If you grant others the right to use your trademark (known as a trademark license), you must always supervise the nature and quality of the goods or services being produced using that trademark.
For example, if you are the owner of a trademark for clothing, and you license its use to a shoe company, you must supervise the quality of the shoe company’s products using your trademark. Specifically, you must diligently monitor the shoe company’s use of your mark to ensure that the company is using it correctly and in accordance with the terms of your contract.
Failure to supervise is referred to as a “naked license,” and the results can be disastrous. Indeed, a naked license can result in your losing the rights to your trademark altogether.
Why do courts force trademark owners to conduct this supervision of their trademarks? Why should they care how a trademark owner licenses its mark? The answer relates to the policy behind trademark law in the United States. A trademark is given to a business as an indicator of the source. It is meant to signify to consumers the origin of products bearing that trademark.
For example, a buyer of soda should be able to walk into a store and quickly see the “Coke” trademark and make a purchasing decision. That consumer’s decision to buy the can of soda is based on the consumer’s familiarity with Coke’s general quality, safety and cost. The goal is, primarily, to benefit the consumers as much as the business itself.
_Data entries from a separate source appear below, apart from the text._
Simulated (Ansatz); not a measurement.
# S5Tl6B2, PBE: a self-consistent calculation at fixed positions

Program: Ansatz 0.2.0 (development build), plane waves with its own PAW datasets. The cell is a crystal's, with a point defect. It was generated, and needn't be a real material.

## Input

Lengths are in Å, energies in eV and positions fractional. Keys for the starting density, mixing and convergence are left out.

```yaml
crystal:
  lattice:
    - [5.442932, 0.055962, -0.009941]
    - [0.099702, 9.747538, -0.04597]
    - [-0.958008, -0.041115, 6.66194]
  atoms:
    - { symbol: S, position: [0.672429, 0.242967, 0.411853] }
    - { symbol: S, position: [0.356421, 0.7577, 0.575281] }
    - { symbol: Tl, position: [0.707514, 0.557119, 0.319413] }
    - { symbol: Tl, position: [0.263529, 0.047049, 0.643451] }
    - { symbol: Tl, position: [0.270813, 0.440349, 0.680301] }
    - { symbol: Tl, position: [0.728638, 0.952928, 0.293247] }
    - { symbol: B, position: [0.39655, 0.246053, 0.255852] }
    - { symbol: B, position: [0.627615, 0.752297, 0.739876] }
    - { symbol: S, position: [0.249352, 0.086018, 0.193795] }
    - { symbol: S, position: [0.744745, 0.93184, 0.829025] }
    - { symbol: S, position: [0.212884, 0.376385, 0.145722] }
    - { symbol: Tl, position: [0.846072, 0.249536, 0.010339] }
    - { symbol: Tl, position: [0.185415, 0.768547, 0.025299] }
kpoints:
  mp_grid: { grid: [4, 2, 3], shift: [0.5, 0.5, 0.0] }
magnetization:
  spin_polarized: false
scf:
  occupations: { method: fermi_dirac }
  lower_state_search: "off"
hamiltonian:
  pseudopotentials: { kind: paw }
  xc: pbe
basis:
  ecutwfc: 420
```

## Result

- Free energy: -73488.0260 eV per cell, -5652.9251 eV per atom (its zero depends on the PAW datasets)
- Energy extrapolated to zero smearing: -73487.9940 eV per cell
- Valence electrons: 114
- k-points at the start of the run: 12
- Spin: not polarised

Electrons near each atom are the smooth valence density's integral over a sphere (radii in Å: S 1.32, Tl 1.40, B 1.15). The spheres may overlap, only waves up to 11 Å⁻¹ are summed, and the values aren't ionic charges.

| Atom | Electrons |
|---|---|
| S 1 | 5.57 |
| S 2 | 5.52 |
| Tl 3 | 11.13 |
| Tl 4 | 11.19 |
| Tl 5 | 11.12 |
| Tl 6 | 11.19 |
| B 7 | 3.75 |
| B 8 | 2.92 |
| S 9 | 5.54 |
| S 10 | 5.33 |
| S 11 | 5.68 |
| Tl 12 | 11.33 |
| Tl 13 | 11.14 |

What if Coke, seeking to make some quick cash, decided to license its name and logo to another soda company? Imagine that the first company to make an offer on the name and logo was not very sophisticated; its product was essentially cloudy water with lots of unhealthy syrup and poor quality control. Now, imagine that Coke made no efforts to police the company’s use of its mark, or the products to which the marks were attached. A consumer would naturally walk into a store, buy the sludgy soda, and be gravely disappointed upon learning that the “Coke” company did not, in fact, produce it.
This sort of a naked license would not be permissible, and indeed, could result in Coke losing its right to have its mark at all. Courts want trademarks to convey the source of origin to the marketplace. If the mark owner makes no effort to track or police its own mark, then the mark essentially losing its meaning as an effective source identifier.
Courts will often strip trademark owners of trademark rights if they issue naked licenses of the marks.
In a 2002 case, a court cancelled the trademark rights of a licensor of a wine trademark because the company failed to supervise a company that had licensed the trademark. Barcamerica International USA Trust v. Tyfield Importers Inc., 289 F.3d 589 (9th Cir. 2002). Most trademark licenses are drafted to avoid this result by requiring that samples of all licensed trademark goods be periodically submitted to the trademark owner for approval and quality control.
Similarly, in Eva’s Bridal Ltd. v. Halanick Enterprises, 639 F.3d 788 (7th Cir. 2011), a family-owned bridal shop failed to supervise its licensees and as a result abandoned its right to the licensed mark. A similar result was reached when an organization did not exercise contractual or actual control over a licensee. The arrangement was considered to be a “naked license,” resulting in trademark abandonment and the loss of all trademark rights. FreecycleSunnyvale v. Freecycle Network, 626 F.3d 509 (9th Cir. 2010).
In short, if you own a trademark and are considering licensing it to another person or company, make sure that you have a robust system of policing the mark. You should receive regular reports on the goods the company is selling with your mark and the nature of the use. You should also regularly test samples of their products for quality.